Obama’s farewell: a climate of change, but little hope

'Yes, we can' he promised Americans. As he said farewell tonight, Barack Obama reflected on the past eight years - and the future

Obama’s farewell: a climate of change, but little hope

After eight years as President of the United States, Barack Obama has made his farewell address as leader.

He returned to his home town of Chicago to give a final farewell address to the nation.

The outgoing President spoke at the McCormick place Convention Centre near the shore of Lake Michigan to a much smaller crowd than the 240,000 people who gathered in the city for his historic victory speech in 2008.

He thanked thousands of supporters and reaffirmed his belief in the power of change, hearkening back to the “hope and change” message of his first campaign for president in 2008.

“America is a better, stronger place than it was when we started,” said Obama, listing the achievements of his administration, including same-sex marriage, the Iran nuclear deal and killing Osama bin Laden.

The crowd started booing when Obama referred to next week’s inauguration of Donald Trump. He told them to stop and noted the importance of “the peaceful transfer of power from one freely elected president to the next.”

He was interrupted by chants of “Four more years!”.

Obama responded: “I can’t do that.”

In the aftermath of the election, Obama acknowledged that the nation’s progress has been “uneven”.

He said that for “every two steps forward, it often feels we take one step back”.

But the outgoing President – who conspicuously mentioned his successor by name only once in his hour-long speech – said the country is striving for “forward motion, a constant widening of our founding creed to embrace all, and not just some”.
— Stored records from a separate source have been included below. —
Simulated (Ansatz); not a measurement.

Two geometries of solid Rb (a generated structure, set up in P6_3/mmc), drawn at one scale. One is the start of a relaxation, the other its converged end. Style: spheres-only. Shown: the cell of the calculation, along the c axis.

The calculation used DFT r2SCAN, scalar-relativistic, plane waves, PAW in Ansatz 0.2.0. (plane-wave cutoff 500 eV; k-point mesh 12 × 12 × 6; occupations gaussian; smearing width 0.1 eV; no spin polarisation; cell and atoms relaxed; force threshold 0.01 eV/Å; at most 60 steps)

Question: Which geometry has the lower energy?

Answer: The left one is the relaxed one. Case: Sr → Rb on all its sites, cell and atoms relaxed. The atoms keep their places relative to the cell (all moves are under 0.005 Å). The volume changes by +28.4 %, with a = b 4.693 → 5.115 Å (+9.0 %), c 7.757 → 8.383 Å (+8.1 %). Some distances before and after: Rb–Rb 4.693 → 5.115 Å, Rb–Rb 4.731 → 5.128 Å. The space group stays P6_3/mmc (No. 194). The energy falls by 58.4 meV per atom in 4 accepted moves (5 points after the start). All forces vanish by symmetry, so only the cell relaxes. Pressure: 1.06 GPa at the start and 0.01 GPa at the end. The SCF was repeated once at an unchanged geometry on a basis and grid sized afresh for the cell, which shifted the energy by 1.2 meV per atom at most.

Obama said that protecting the nation’s way of life is the job of citizens as well as the military.

He said that “democracy can buckle when we give in to fear”.

“If you’re disappointed by your elected officials, grab a clipboard, get some signatures and run for office yourself,” he said.

“Show up. Dive in. Stay at it. Sometimes you will win. Sometimes you will lose.”

Obama also referred to Trump’s campaign calls for a temporary ban on Muslim immigration to the United States.

The outgoing President said he rejects discrimination against Muslim Americans, and drew cheers for saying they are “just as patriotic as we are”.

First lady Michelle Obama, Vice-President Joe Biden, his wife, Jill Biden, and many current and former White House staff members and campaign workers attended the speech.

During the speech, Obama took a moment to thank his wife and his daughters Malia (who was not present) and Sasha for sacrificing for his political dreams.

He noted that his partner for the past 25 years took on a role she did not want and made it her own with “grace and grit and style and good humour”.

“A new generation sets its sights higher because it has you as a role model,” he said.

“So you have made me proud and you have made the country proud.”

He said choosing Biden to be his Vice President was the first and best choice he made.

Mr Obama said Biden — “the scrappy kid from Scranton who became Delaware’s favourite son” — has not only been a great Vice President during the past eight years, but he also was an unexpected gift.

The outgoing President said that in Mr Biden, he gained a brother.

“We love you and Jill like family, and your friendship has been one of the great joys of our lives,” he said.

Even the final trip on the presidential aircraft was a moment tinged with wistfulness. It was Obama’s 445th trip on Air Force One, a perk he has said he will miss when he leaves office.

“The President is not one to be overly sentimental, but given the circumstances, I think it would be unrealistic to expect anybody to not feel some nostalgia for this moment,” his spokesman, Josh Earnest told reporters travelling with Obama.

Obama will vacate the White House in 10 days. He plans to remain in Washington for the next two years while his younger daughter, Sasha, finishes high school.

He has indicated he wants to give Trump the same space that George W Bush gave him after leaving office by not maintaining a high public profile.

In the days leading up to the address, crowds braved the cold, lining up at McCormick Place in the early hours of the morning in the hope of getting their hands of a ticket to the historic address.

 

Obama’s speech is the final act of a months-long farewell tour, manifested in extended magazine interviews, lengthy television sit-downs, and the White House’s own efforts to document the President’s waning administration.

Through it all, Obama has sought to highlight the achievements of his presidency using statistics showing the country better off now than eight years ago. He’s offered a rational view of Trump’s election and rarely lets on to any apprehension about his future as an ex-president.

Michelle Obama offered a more candid view in a scaled-back version of her own farewell. She sat for an hour-long interview with Oprah Winfrey, frankly admitting that Democrats were now “feeling what not having hope feels like.”

And she became emotional during her final set of formal remarks at the White House on Friday, her voice quaking and eyes welling with tears as she told a crowd of educators: “I hope I made you proud.”